The director who told David Harbour to “act more handsome”
While David Harbour has immortalised himself into the hearts and minds of TV show fanatics with his role as Jim Hopper in the Netflix science fiction series Stranger Things, the New York-born actor’s career goes some way back to the mid-2000s, with several supporting performances in some seriously acclaimed movies.
Harbour’s appearances in the likes of Quantum of Solace and War of the Worlds prepared him for life in the spotlight following the success of Stranger Things, and he also had the fortune to play in one of the greatest movies of the 2000s, Ang Lee’s romantic neo-Western Brokeback Mountain, also starring Jake Gyllenhaal and Heath Ledger.
Lee’s film, an adaptation of the 1997 short story by Annie Proulx, examines the complex, intense and at times reluctant romantic relationship between two cowboys in the American West between the years 1963 and 1983. Both Gyllenhaal and Ledger gave phenomenal performances, and the film won three Academy Awards, including ‘Best Director’ for Lee.
During an interview with Yahoo, Harbour opened up on what it was like working with Lee, saying he “was so funny and weird. I really loved him… It was such a strange thing because I read that script, and I was like, ‘This is one of the great movies of all time. It’s a great love story. It’s a beautiful script.’ And it really was just right from the page, just stunning.”
Going on to explain what the reception of the film was like when he was promoting it, Harbour continued, “I remember on all the talk shows, it was like a big joke, ‘the gay cowboy movie.’ It was just a big joke all over everywhere, how we were making a gay cowboy movie. It was so ridiculous. And I remember thinking that when you see this movie, you’ll get it, but on the page, it looks silly.”

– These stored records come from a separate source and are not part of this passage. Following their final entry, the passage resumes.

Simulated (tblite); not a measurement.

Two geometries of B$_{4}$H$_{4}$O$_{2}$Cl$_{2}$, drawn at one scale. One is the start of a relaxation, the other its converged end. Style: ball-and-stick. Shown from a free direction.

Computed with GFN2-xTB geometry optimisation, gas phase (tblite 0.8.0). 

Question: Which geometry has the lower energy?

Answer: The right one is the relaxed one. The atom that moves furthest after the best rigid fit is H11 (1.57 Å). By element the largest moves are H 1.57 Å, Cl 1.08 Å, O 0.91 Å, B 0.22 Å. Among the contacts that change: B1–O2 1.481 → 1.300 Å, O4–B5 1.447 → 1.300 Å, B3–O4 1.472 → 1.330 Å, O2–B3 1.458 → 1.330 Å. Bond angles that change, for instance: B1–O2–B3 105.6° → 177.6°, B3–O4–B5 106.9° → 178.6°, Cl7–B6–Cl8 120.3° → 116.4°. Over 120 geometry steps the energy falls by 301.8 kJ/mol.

Indeed, at the time Brokeback Mountain was released, the world was not exactly the sex-positive environment that we have slowly moved towards today. Rather, the film was the talk of tabloids, offices and playgrounds and was sometimes used as an insult against homosexuality.
Still, Harbour looks to have a deep love for his being in the film, noting his experience making it, “When I got up there to film it, they were doing some really fun work… You could just feel that we were making something really creative and really beautiful.”
There was an amusing occurrence with Lee, though, in which Harbour was asked to act “more handsome”. The actor added. “He gave me a note as he came in for a real tight closeup at one point, and I did a couple takes of it. He wasn’t quite happy… And then finally he came over to me, came up right close to me and went ‘More, uh, more handsome.’ And then he ran away, and I was like, ‘Bro, I think that’s a note for your casting director.’ But I took it as best I could and tried to square my jaw off. And he liked it.”